LinuxQuestions.org - Merging files and removing near-duplicates

Yes, yes there is :)

rub a little perl on it. perl is designed to handle just this sort of "difficult" problem, doing funky things with files of text.

i am assuming that the following output would be acceptable, the files are combined as you describe, but the output sorting isn't exactly as described in your post (1,10,2,3 instead of 1,2,3,10), but should be close enough to import into a database, etc.

Code:

zidane@greymist:~/dev/lq$ ./combine.pl file1.txt file2.txt

#1 John Smith

#10 Greg

#2 Jane Doe

#3 Lord Fnord

J-4 Santa Claus

zidane@greymist:~/dev/lq$

if this is ok, then you're in luck.

the perl script is as follows (dont panic, the actual script is much smaller than it looks here, i put lots of whitespace and comments into my code so people can see what is happening)

Code:

#!/usr/bin/perl

use strict;

use warnings;



#get the filenames

my $filename1 = shift;

my $filename2 = shift;



#create a hash table to store the lines

my %temphash;



#load up the second file, so later we can overwrite this with

#the details in the first file.



#open the second file

open(FILE2,$filename2) or die "could not open $filename2 for reading\n";



#load the second file

while (<FILE2>) {

        

        #regex out the field id

        /^([^\s]+)/;

        

        #and put it in the hash

        $temphash{$1} = $_;

        

}



#close the second file

close(FILE2);







#now, overlay the data with the first file



#open the first file

open(FILE1,$filename1) or die "could not open $filename1 for reading\n";



#load the first file

while (<FILE1>) {

        

        #regex out the fieldid

        /^([^\s]+)/;

        

        #and put it into the hash, overwiting any existing lines

        #from the first file

        $temphash{$1} = $_;

        

}



#and now close the first file

close(FILE1);





#now, for each row we have

foreach my $row ( sort(keys(%temphash)) ) {

        

        #echo the line to screen

        print $temphash{$row};

        

}



#all done, yay!

Since this post is in the newbie section, i'll assume you've never used perl before and break down what you need to do to get this script running on your machine. If you're experienced with perl, feel free to skip ahead.

1. make sure you actually have perl installed (you should, it's a standard tool). To verify you have perl installed, on the command line, run the following command:

Code:

perl -v

if you see perl telling you about itself, you're good to go. if you see anything resembling "command not found", stop right here and install perl.

2. copy the above code into a plain text file, everything from "#!/usr/bin/perl" right down to "#all done, yay!". save the file as "combine.pl"

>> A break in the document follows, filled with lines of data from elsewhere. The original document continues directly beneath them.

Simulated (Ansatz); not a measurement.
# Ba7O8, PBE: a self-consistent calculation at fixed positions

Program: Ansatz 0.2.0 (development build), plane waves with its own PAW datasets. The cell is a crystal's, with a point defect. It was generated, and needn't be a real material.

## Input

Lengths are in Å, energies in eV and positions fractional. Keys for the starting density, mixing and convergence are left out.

3. chmod the file to make it executable, so you can run the program, using the following command:

Code:

chmod +x ./combine.pl

4. now you have combine.pl ready to run. you should run the script as follows

Code:

./combine.pl file1.txt file2.txt

the script will read in both files, and output a combined list of entries as described in your post.

Important Note: The script will load both files into memory, if your files are enormous, you should be cautious, as it may run out of memory. make sure your files are smaller than the available memory of your machine. (i.e. if you have 2GB of memory, make sure your files are smaller than 1.5GB)

Hope this solves your need. If you need to tweak it a bit, feel free.

Have fun :)